The test section of the flowloop has a unique geometry to mimic subsea jumpers, with three low points and two high points standing 13′ 2″ tall. The test section is fitted with twelve pressure and temperature sensors spread regularly, a MEG sensor, a valve to simulate the wellhead choke, and a viewing window. In each test, the jumper low points were loaded with aqueous solutions of MEG (0 to 30 wt%) and pressurized with domestic Perth natural gas at a pressure of 1200 psig and pipeline temperature ranging from 41°F to 25.8°F (+5 to -4°C).

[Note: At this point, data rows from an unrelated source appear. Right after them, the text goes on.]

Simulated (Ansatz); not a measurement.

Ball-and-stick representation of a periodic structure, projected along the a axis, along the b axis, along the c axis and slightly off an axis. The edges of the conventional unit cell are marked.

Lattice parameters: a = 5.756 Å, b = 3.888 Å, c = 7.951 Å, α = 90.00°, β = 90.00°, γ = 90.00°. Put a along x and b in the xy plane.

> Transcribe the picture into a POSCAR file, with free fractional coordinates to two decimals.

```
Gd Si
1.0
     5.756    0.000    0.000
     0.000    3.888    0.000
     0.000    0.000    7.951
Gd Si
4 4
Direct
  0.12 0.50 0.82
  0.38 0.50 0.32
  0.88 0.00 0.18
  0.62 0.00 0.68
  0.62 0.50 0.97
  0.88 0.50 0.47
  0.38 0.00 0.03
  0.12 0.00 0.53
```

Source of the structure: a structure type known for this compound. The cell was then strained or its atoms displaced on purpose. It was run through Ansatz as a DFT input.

The extent of hydrate restrictions or blockages was evaluated through the dynamic pressure drop behavior observed throughout the flowloop. A closer assessment of the pressure drop trace during gas restart suggests that the severity of the hydrate restriction decreases as the MEG content is increased above 10 wt%. Further, our preliminary experimental results illustrate that severe hydrate deposition in the jumper could be completely avoided by injecting MEG at concentrations above 20 wt%. This corresponds to an approximately 50% reduction in MEG content, where ≈38 wt% MEG dosage was required for complete thermodynamic hydrate inhibition at the pressure and temperature conditions used in this trial.
Our unique flowloop facility offers new insight toward hydrate formation in complex subsea jumper-like geometries. Our findings may assist operators in controlling the extent of hydrate formation and deposition in jumper geometries, by optimizing the MEG injection and subsequently supporting lower-CAPEX tieback development concepts.